Source: From DICTIONARY OF NORTH CAROLINA BIOGRAPHY edited by William S. Powell. Copyright (c) 1979-1996 by the University of North Carolina Press. Used by permission of the publisher. www.uncpress.unc.edu

Hardin Edwards Taliaferro (1811-2 Nov. 1875), humorist and preacher, was born in Surry County, the youngest of nine children of Charles and Sallie Burroughs Taliaferro. The Taliaferros, their surname an anglicization of the Norman-French Taillefer, established themselves in England about 1200. The American branch came from Robert Taliaferro, an immigrant to Virginia before 1645. Brothers and sisters of Hardin, known in his youth as Mark Hardin, were John, Elizabeth, Charles, Mary, Richard, Dickerson, Benjamin, and Sallie. In the mountains of Surry County, the well-to-do Taliaferros, linked by ties of friendship and marriage to the family of Governor Jesse Franklin, were leaders in cultural and political affairs. Young Taliaferro worked at the local tub mills, read books from the large library of his neighbor Meshack Franklin, observed the unrestrained antics of the natives, and listened to their tall tales. In 1829 he followed his older brothers Charles and Richard, both Baptist ministers, to Roane (now Loudon) County in eastern Tennessee, where he became a tanner and farmer. Two years later he was baptized and attended an academy in nearby Madisonville, where in 1834 he married Elizabeth Henderson and was ordained to preach.

He moved to Talladega, Ala., in the fall of 1835 and for the next twenty years served a number of churches in the Coosa River Association. Beginning in 1849, Taliaferro passed through a "great spiritual conflict," the nature of which he disclosed in his first book, The Grace of God Magnified (1857). "Salvation by grace and grace alone was ever thereafter his perpetual theme," reported his brother-in-law Samuel Henderson, also a Baptist preacher. By January 1856 Taliaferro had located in Tuskegee to assist Henderson in editing the weekly South Western Baptist.
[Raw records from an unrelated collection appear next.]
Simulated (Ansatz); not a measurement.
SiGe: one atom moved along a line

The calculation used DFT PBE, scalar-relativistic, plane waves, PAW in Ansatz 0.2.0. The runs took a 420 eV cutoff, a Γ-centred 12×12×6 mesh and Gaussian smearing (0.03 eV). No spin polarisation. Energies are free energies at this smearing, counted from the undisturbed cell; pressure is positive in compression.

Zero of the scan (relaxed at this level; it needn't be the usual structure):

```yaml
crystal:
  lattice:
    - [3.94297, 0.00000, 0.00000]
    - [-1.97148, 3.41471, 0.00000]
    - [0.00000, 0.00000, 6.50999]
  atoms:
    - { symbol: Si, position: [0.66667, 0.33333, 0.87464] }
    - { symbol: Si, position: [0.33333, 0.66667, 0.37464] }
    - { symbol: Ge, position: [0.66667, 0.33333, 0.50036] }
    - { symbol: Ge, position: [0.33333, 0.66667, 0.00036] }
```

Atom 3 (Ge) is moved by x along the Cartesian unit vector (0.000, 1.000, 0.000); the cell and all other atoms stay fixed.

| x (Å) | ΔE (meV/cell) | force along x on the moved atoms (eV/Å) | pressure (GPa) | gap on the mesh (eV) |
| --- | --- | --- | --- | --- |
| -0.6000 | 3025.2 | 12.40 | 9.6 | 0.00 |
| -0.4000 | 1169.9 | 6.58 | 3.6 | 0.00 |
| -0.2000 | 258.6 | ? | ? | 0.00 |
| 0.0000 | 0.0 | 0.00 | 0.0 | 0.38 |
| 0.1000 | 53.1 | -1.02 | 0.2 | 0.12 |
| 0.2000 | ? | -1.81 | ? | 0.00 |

In the summer of 1857 he returned for the last time to Surry County, a visit that sparked memories of his boyhood days along Fisher River. Back in Alabama, he began "to write down some of the scenes and stories of that age and section" in a series of comic sketches published as Fisher's River (North Carolina) Scenes and Characters, by "Skitt," "Who Was Raised Thar" (1859). The book is one of the most joyous expressions of antebellum Southern humor. In using the actual names of his friends and acquaintances, however, Taliaferro did not endear himself to the Surry County folk, whom he called "a healthy, hardy, honest, uneducated set of pioneers." Even his proud boast that he was one "raised among them who knows their worth every way" was insufficient apology for hilarious yarns in which uncultivated yokels told staggering (if delightful) lies, fought, got drunk, and indulged themselves in outrageous shenanigans. In Tuskegee, the pseudonym "Skitt" protected the laughter-loving author of Fisher's River from being identified as the prominent Baptist editor and churchman.

In 1862 Taliaferro gave up his editorial post at the South Western Baptist but stayed on in the Tuskegee area for a decade as minister to several churches. He then moved back to Loudon, where he died. He was survived by his wife and two married daughters, Nancy J. Ham and Adelaide Weaver.

SEE: Richard Walser, "Biblio-Biography of Skitt Taliaferro," North Carolina Historical Review 55 (1978).